Although CES is a massive exhibit that also offers a ton of interesting seminars, many of us are primarily there for the connections and conversations.
Rather spending the week at the show itself, we spend more time having meetings with industry colleagues while so many are in one city at the same time.
So, what were the hottest topics of the backrooms and restaurants in Vegas during CES, when it comes to the telecom retail sector?
Here are my top three trends that seemed to be on everyone’s minds.
1. Device purchases are being further delayed by eSIM technology.
The number of bring-your-own-device (BYOD) activations enabled by eSIM seems to be on the rise. We’ve heard that many of the MVNOs and Tier 1 carriers are seeing a significant increase in BYOD activations. This has a direct effect on the telecom retail industry as it is enabling further delays in the purchase of new handsets, accessories, and warranties. This is in addition to an already slowing buying cycle, due to several factors including a tight economy and more incremental improvements in new device models. And, of course, all this has a knock-on effect. Businesses that traditionally benefitted from attach rates at the point of sale are also seeing declining revenues due to the lack of opportunity in a BYOD activation.
2. The prepaid wireless market is still — and will remain — a hot topic.
Prepaid continues to make a splash. One player in the space that seems to be gaining a lot of traction is Mobile X, the brainchild of former Boost Mobile executive Peter Addington. Mobile X has a “build your own plan’ approach that is very consumer centric and gaining traction. Exciting new players like this are rising along with the rapidly growing prepaid brands of established carriers, such as Total by Verizon, which has pledged to open hundreds of TbV doors this year. We can expect prepaid to continue to be a massive growth area and major topic of discussion for some time to come.
3. AI is driving the push for connected cars.
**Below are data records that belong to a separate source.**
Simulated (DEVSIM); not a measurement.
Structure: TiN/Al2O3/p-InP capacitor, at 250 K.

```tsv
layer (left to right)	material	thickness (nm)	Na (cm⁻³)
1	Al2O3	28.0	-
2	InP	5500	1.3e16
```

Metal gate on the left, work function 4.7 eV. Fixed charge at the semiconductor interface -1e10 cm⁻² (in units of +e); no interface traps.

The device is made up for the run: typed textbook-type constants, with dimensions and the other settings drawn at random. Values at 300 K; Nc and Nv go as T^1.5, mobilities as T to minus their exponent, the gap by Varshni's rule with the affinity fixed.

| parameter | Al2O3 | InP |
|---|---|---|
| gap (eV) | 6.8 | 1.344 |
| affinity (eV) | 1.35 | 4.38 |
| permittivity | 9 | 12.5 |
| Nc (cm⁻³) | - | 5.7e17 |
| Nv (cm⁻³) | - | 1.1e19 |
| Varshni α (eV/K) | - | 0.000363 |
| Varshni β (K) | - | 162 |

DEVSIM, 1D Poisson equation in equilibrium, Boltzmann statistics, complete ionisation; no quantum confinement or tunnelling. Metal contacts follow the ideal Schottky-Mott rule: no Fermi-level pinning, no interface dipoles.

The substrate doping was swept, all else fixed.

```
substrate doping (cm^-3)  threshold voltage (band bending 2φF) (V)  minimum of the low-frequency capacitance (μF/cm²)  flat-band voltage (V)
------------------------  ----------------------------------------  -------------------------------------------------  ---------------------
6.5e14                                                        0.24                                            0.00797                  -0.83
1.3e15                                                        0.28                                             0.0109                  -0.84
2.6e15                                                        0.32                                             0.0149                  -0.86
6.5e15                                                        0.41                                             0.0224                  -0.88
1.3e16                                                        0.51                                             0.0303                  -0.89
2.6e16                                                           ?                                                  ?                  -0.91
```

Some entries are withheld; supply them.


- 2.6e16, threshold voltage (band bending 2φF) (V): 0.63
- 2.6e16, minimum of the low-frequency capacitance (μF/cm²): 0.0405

With all the hype over AI over the past year, and at CES itself, consumer expectation is now driving the need for connected cars. The utility of AI in new handsets is expected to be seamless with its user’s connected car, with each talking to the other and offering automatic assistance such as directions and traffic predictions. With many manufacturers introducing AI in the cockpit, it won’t be long before this kind of advanced connectivity in cars will be expected, versus a nice-to-have, for the early adopters.